Issue: the advantages of the tech revolution have not been evenly distributed
There are many great businesses and management teams in Southern Africa that lack the time and resources to effectively leverage what is coming out of Silicon Valley and Silicon Cape. These companies do not need to take technical risk or have a huge IT budget, they need to cut through the noise to use tech products and services that can meaningfully bring their business forward.
This divide between tech and more traditional industries will grow wider still unless we build the tech-enablement bridge so that these companies too can evolve. If we help grow traditional, “boring” businesses into local champions by providing growth capital, operational support and tech-enablement, we will turn this demographic bulge into a demographic dividend. This will create new, sustainable, quality, attainable jobs and it will keep spending and profits local.
This is economic growth that will reach all Southern Africans. In other words, we need to grow our own Domino’s rather than create the next Google.
Solution: focus on job-creating sectors that do not need to create tech, but can leverage tech ...
We need pizza companies, not search engines: in the US, Domino’s employs twice as many people as Google. And these Domino’s jobs are spread across the country, across educational backgrounds and across LSMs. After all, Domino’s can’t outsource or offshore pizza-making the way tech companies can search the globe to hire the cheapest programmer.
Plus, growth from companies in traditional sectors have a multiplier effect; they circulate more money locally, which grows the local economy. Tech companies create diseconomies of scale; they shrink market sizes and grow themselves with a fraction of the number of employees.
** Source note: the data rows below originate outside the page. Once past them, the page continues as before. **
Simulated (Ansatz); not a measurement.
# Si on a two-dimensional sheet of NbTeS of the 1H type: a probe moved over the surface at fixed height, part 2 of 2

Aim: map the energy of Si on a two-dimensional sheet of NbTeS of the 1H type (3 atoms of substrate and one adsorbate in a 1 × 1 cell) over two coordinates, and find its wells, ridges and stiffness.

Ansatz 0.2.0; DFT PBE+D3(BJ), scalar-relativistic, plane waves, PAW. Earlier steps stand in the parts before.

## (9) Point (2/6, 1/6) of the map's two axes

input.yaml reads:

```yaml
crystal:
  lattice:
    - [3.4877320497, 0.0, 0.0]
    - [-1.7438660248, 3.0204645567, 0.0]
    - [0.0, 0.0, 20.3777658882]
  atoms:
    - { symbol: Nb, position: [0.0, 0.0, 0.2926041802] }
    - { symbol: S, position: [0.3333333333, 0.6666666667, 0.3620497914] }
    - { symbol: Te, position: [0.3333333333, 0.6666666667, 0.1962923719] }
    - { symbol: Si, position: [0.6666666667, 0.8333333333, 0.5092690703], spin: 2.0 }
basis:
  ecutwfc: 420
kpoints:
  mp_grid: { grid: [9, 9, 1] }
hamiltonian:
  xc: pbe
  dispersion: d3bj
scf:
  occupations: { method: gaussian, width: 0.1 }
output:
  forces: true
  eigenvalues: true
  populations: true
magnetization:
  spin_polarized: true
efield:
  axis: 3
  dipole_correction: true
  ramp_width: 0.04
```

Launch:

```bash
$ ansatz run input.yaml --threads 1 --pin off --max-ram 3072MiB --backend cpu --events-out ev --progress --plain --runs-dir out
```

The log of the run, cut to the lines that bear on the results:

Much like Domino’s did with its digitally enhanced fulfilment and delivery system, there are durable, resilient, “boring” industries and companies in Southern Africa that will not be disrupted by tech, but that can be modernised. These are usually companies that work with the physical world; they work with “atoms” (physical goods and services) and they leverage “bits” (tech, other software).
We’ve seen that implementing simple tech-enabled bridges for traditional business capability needs can have a significant result. Traditional sectors will always need to manage, automate, sell, and market and there are many great tools available for small, growing businesses (SGBs), but it’s hard for them to know which capabilities to tech-enable and which tools provide the best results.
At the end of 2020, what was the best-performing 2004 initial public offering — Domino’s Pizza or Google? The answer is Domino’s by almost two times. And since 2010? Domino’s outperforms every “high-flying” Faang (Facebook, Amazon, Apple, Netflix, Google) stock.
And the best part is that the Domino’s-like industries are not winner-take-all like their tech counterparts. There are thousands of job-creating profitable pizza companies in the US, but only one profitable search engine.
This is why we don’t invest in tech, we use it to create results. We believe there are durable, resilient, “boring” industries that will not be disrupted by tech, but that can be modernised.
We bring the resources, insights, and the operator-investors to make tech solutions work for small, growing businesses. These solutions help them outperform their market and since top money, talent and tech usually ignore these companies, there is a huge market inefficiency and opportunity.
For example, one of our portfolio companies is Wukina, “Africa’s Avon for Wigs”. Wukina sells wigs and hair care — classic, quality products in a large, fragmented market. However, Wukina outperforms on execution because it uses Netready, Flutterwave and Payfast to sell; Xero Accounting, Dear Inventory Management and Zapier to manage financials, inventory and data; and Klaviyo, Facebook Business Manager and Google Ads to automate its marketing.
Consequently, these solutions help small, growing businesses such as Wukina grow, upskill their teams and create long-term, sustainable jobs in the process.
We have invested in and brought new tools to companies in these “old” industries: in addition to hair care, we’ve invested in biltong, shoes, energy bars, lettuce and batteries. We gave these businesses growth capital, provided operational support and brought technology solutions where they were most needed. This approach has helped to create 400 full-time jobs across our portfolio and grown each company by between three and 100 times.
And this is with just 10 companies: there are thousands of companies out there already that both need this support and could create this type of impact and financial return. Thus, the opportunity for jobs and financial returns and our focus, should be on growing and modernising these small, growing businesses, not with fourth industrial revolution but with a tech-enablement bridge.
• Anesu is an operator-investor and Shaikh a principal, at Secha Capital.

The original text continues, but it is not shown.